|Detecting googlebot and sending it noindex nofollow|
| 10:27 pm on Feb 19, 2008 (gmt 0)|
I wish to ban google from some pages on my site, but its a content driven ban, not a contained withint this folder/ these urls type ban.
eg, If googlebot requests a page and I use code to determine whether the page served is "rich enough" for google to see.
If its not, I serve a no index no follow meta tag.
As the test for richness seems to bne lss for msn and yahoo, i would still apply this test but apply it differently.
Is this ok? Am i cloaking?
| 10:40 pm on Feb 19, 2008 (gmt 0)|
yes you are. If you are showing the same page to humans and it is different to *only* a se bot - then that is the definition of cloaking.
If the content serving is based on:
- time of day
Then that can/could pass as acceptable because you are serving different content to alot of different people.
| 11:17 pm on Feb 19, 2008 (gmt 0)|
ok... but you see what i am trying to do yes?
I might have 100 listing in a directory site.
15 of them are unique to my site and are rich, google worthy content.
the other 85, are not, many sites listing these details.
I of course want people to be able to navigate to all pages and my site is less useful to visitors if I only display unique data... but if my site is to be penalised because of the 85 pages of not rich content... i want search engines not to see them.
Its not an attempt to trick search engines... its just a "hey, is that you google? This page is not up to your stringent standards so please don't visit it or index it.. the page is useful though to my visitors and msn/yahoo like it, so I want them to see it. ok?
with a 100 page site, i could do this with a large robots.txt... i just can't do it using robots.txt on large sites.
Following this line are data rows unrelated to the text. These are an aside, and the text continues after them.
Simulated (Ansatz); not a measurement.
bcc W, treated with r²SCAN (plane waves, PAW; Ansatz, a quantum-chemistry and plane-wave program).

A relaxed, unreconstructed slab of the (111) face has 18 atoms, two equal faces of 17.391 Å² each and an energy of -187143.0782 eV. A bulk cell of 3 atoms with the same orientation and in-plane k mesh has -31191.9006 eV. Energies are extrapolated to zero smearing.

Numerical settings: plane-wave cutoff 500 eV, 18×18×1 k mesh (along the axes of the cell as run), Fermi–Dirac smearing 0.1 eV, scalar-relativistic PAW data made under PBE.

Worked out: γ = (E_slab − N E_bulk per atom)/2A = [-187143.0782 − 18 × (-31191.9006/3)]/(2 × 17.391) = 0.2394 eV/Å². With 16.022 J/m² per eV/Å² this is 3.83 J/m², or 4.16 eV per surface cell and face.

| 12:17 am on Feb 20, 2008 (gmt 0)|
>> i just can't do it using robots.txt on large sites
Can you separate the content? You could put those pages in a sub-directory and use a single line in the robots file to exclude it.
| 12:46 am on Feb 20, 2008 (gmt 0)|
Google offers page exclusions (although they don't provide an example of same):
| 12:56 am on Feb 20, 2008 (gmt 0)|
|Its not an attempt to trick search engines... its just a "hey, is that you google? This page is not up to your stringent standards so please don't visit it or index it.. the page is useful though to my visitors and msn/yahoo like it, so I want them to see it. ok? |
So you'd be okay explaining to a Google engineer that part of your website is not up to Google's standards so you decided to hide that from Google. If what you're saying is true, then you don't really have an alternative do you?
| 12:58 am on Feb 20, 2008 (gmt 0)|
Can't you also just do a
<meta name="googlebot" content="noindex,nofollow">
so that google won't crawl your page but everyone else will?
| 3:25 am on Feb 20, 2008 (gmt 0)|
yes thats my answer.
Googles standards of what should be in their index, are not equal to what should be in a website.
My site is about horse trainers. I have details of 12,000 horse trainers. anyone coming to my site, should be able to search and find any horse trainer on it.
But some of my horse trainer listings are no more rich than the yellow pages listing, thus it make no sense for that page to be in google, its a duplicate.
The rich pages where a trainer has filled out lots of specific details, breeds, training techniques, champions theyve trained etc,,, these should be in.
i am fine to allow msn/yahoo to see all pages.
google says don;t show the bare listing date... or thats what they seem to be saying..
but of course these bare listings should stay on the site. Just because they have not been updated to 'better than everyone else' on the ent, does not mean my site visitors don;t want to see them.